Re-joining his unit, in April 1916 the battalion went to France, where it was disbanded. Coulson, now a sergeant, was sent to the 12th London Battalion (the Rangers) who on 1 July were in the diversionary attack on the Gommecourt salient north of the main Somme offensive. The Rangers lost 17 of their 23 officers and 498 of the 780 other ranks that day. 

On 7 October the Rangers took part in the battle for the Transloy Ridges. Coulson, was in the first wave of the attack when he was shot in the chest by a sniper. He died the next day at the casualty clearing station and was buried in the Grove Town Cemetery, Meaulte, France.
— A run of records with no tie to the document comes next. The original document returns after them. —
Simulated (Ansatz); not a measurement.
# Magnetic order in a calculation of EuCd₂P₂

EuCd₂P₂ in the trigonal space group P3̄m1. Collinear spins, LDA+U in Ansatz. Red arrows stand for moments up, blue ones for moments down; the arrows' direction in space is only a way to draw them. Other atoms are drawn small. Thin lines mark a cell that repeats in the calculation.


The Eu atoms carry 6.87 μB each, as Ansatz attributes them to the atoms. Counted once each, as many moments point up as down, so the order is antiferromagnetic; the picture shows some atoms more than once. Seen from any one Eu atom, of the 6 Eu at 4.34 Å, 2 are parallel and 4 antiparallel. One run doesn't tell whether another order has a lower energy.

Leslie’s poems were collected and published in a slim volume by his father in 1917. ‘From an Outpost and Other Poems’, sold more than 10,000 copies that year and quickly went through four impressions.

The last verse of ‘The Rainbow’ conveys Leslie’s feelings of being in the trenches:

When night falls dark we creep
In silence to our dead.
We dig a few feet deep
And leave them there to sleep
But blood at night is red,
Yea, even at night,
And a dead mans face is white.
And I dry my hands, that are also trained to kill,
And I look at the stars for the stars are beautiful still.

The poem ‘Who Made the Law’ became his best known when it appeared in the collection, 'Poetry of the Great War', edited by Dominic Hibberd and John Onions (1986).

Who made the Law that men should die in meadows?
Who spake the word that blood should splash in lanes?
Who gave it forth that gardens should be bone-yards?
Who spread the hills with flesh, and blood, and brains?
Who made the Law?

Who made the Law that Death should stalk the village?
Who spake the word to kill among the sheaves,
Who gave it forth that death should lurk in hedgerows,
Who flung the dead among the fallen leaves?
Who made the Law?

Those who return shall find that peace endures,
Find old things old, and know the things they knew,
Walk in the garden, slumber by the fireside,
Share the peace of dawn, and dream amid the dew
Those who return.

Those who return shall till the ancient pastures,
Clean-hearted men shall guide the plough-horse reins,
Some shall grow apples and flowers in the valleys,
Some shall go courting in summer down the lanes –
THOSE WHO RETURN.

But who made the Law? The Trees shall whisper to him:
“See, see the blood – the splashes on our bark!”
Walking the meadows, he shall hear bones crackle,
And fleshless mouths shall gibber in silent lanes at dark.
Who made the Law?

Who made the Law? At noon upon the hillside
His ears shall hear a moan, his cheeks shall feel a breath,
And all along the valleys, past gardens, crofts, and homesteads,
HE who made the Law,
He who made the Law,
He who made the Law shall walk along with Death.
Who made the Law?

Discussing the poem in 2007 Vivien Whelpton says, ‘Until its close this poem might be read as a political statement, but the final stanza reveals it as a spiritual outcry. It is God who has betrayed the human race
. She goes on to say, ‘But it is principally about the waste of human life. It is remarkable for its anger, its humanity, its foresight and its form. And it was written in September 1916, barely half-way through the war’.

His father Frederick died in 1922 at 68 Corringham Road Golders Green from influenza and pneumonia. He was a columnist for 25 years under the pen name of ‘Vexatus’ for The Sunday Chronicle. 

Further tragedy followed, and three years later son Raymond shot himself with his service revolver in the garden of the Golders Green house where he lived with his mother Ada. He had suffered a nervous breakdown a few weeks previously and was very depressed. He was 37 and left a note saying he was going to kill himself and his mother Ada Mary. As the coroner said at the inquest; luckily, she slept with her door locked.